In my last post, I mentioned that the best way to buy costumes was to go to a thrift shop. Certainly you wouldn't need to be a genius to figure out that you can save money by buying your clothes second hand, so you may at first think that there's nothing to write about here. But there is a worrisome problem regarding used clothes: in certain circles (think hipsters), they are trendy, and with trendy comes rising prices.
But how can this be? Once, people only wore old used clothes because they were cheap. Then hipster trendster types decide that for some reason old clothes were suddenly even cooler than that band you don't even know about yet. If hipsters want a certain (effortless?) look, they will go to all ends of the earth to make it happen, including spending tons of money on their clothes. But their cool, effortless look would be completely destroyed if their hyper-judgemental friends were to figure out that they bought expensive clothes. So what to do? Well, enter the 'vintage' clothing shop, a second hand store that sells crummy used clothes for new clothes prices. What a great idea! This way, trendsters can successfully waste their Jamba Juice salaries on some stupid-looking expensive skinny jeans, and then before any of their catty friends ask how much they paid, they can flippantly remark how they got it second hand.
But with all these fake thrift stores popping up to serve the hipsters, how is a true Tight Fist supposed to discern between a real second hand store, and a pretentious 'vintage' hell hole? Here are some tips to figure it out:
1. Does the name of the store contain the words 'vintage' or 'retro'? If so, get the hell out of there. If you were to look up these words in a dictionary, you should find the following definition 'adjective used to describe items that are old yet inexplicably expensive'. (Note that this is also the definition of the word 'antique'.)
|Way too Hot = Way too Expensive|
2. Is the person behind the counter young, wearing nice clothes, and/or even remotely attractive? If you want to sleep with the cashier, you are in the wrong place. Real thrift stores have elderly volunteers behind the counter, not aspiring jeans models.
3. Is there music playing that was made in the past 10 years? If the music is designed to lure in hipsters and their fat allowances, you have lost your way. Instead, you should look for music designed to remind poor old people of happier times. (Maybe this one?)

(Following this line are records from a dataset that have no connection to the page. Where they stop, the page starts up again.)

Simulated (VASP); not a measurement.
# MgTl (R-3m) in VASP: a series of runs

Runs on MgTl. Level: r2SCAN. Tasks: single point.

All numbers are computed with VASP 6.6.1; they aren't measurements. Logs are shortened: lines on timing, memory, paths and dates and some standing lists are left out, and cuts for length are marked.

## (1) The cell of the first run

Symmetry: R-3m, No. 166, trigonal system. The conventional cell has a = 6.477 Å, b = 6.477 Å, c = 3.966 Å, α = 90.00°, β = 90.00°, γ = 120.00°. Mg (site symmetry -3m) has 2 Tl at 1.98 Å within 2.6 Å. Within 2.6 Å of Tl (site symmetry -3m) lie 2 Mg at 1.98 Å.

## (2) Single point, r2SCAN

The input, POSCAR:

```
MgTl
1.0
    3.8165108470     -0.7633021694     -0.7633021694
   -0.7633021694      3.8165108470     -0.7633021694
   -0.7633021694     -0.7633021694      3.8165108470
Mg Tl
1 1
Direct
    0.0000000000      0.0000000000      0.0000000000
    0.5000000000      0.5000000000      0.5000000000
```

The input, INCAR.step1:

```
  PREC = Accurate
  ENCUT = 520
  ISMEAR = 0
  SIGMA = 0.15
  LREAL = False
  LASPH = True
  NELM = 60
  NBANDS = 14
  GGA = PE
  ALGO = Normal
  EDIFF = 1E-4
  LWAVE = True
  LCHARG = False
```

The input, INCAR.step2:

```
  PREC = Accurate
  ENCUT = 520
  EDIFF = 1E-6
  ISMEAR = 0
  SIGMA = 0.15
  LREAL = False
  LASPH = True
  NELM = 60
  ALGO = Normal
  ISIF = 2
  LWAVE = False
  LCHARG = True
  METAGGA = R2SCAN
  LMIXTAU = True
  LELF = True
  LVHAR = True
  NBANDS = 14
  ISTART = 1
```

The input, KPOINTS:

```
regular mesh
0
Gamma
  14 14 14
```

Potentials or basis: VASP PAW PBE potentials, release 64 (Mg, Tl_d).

4. Is there lighting that is not big flourescent tubes? Fancy lights just add to your costs. Decent thrift stores do not blow your savings on lampshades.
5. Are the clothes freaking cheap? I know this sounds like a no-brainer, but a lot of peoples' perceptions of what clothes should cost are totally out of whack. So I suggest the following barometer: the Marshalls/TJ Maxx test. If the (used) clothes cost anywhere near the price of the same (new) thing at Marshalls, you would be a complete idiot to purchase it. Case closed.
So have fun shopping, but not too much fun. Even if you find great clothes at a real cheap thrift shop, the eternal Tight Fist rule of 'Don't Buy Crap You Don't Need' rules supreme. Just because you find a cheap pair of jeans, you are not allowed to buy it if you already have a perfectly good pair at home. Case closed.